The granularity of growth

| Book Excerpt

"Just running faster on the market share treadmill will not secure the future of your company. With typical McKinsey rigor, [the authors show] that where you compete is even more important than how. A great corporate strategy book with very practical applications."
—Dick Anderson, former vice-chairman, BellSouth

Identifying opportunities on a granular level is key

We all know intuitively that growth is good. It creates healthy companies, opens up opportunities, and excites talent. Without it, companies cannot deliver the continuous increases in revenues and returns that shareholders demand.

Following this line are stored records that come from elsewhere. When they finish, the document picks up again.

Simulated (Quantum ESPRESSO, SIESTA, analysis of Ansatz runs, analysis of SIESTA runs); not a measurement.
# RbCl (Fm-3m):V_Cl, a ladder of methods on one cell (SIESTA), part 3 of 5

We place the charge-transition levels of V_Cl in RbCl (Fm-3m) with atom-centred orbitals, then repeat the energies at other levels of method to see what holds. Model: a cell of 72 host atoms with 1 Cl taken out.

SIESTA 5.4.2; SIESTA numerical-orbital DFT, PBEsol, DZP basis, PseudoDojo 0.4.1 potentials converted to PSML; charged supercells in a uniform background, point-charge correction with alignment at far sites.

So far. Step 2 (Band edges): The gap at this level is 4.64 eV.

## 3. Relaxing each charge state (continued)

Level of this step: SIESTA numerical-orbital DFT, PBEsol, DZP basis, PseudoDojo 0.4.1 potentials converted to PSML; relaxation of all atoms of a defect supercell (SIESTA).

But where does growth come from, especially in large, global companies where a reasonable growth rate can mean hundreds of millions, if not billions of dollars in additional revenues a year? That is the question that Patrick Viguerie and Sven Smit, directors at McKinsey & Company, and Mehrdad Baghai, managing director of Alchemy Growth Partners, answer in The Granularity Of Growth (Wiley, April 2008).

Unlike previous books based solely on anecdotal evidence, The Granularity Of Growth derives from the authors' three-year, in-depth, analysis of four hundred of the world's largest companies. One of their most surprising conclusions is that increased market-share is seldom a driver of growth. They contend, instead, that growth is driven by where a company chooses to compete: which market segments it participates in and how much merger-and-acquisition activity it pursues in these markets. The key is to focus on granularity, to breakdown big-picture strategy into its smallest relevant components.

To uncover pockets of opportunity, executives need to dig down to deeper levels of their businesses and organizations. In other words, they need to analyze their businesses at a more granular level. The seemingly counterintuitive findings in The Granularity Of Growth have important implications for management teams and the way they think about their companies' resources, not least of all, how they allocate their own time, as well as which businesses and market segments they chose to compete in.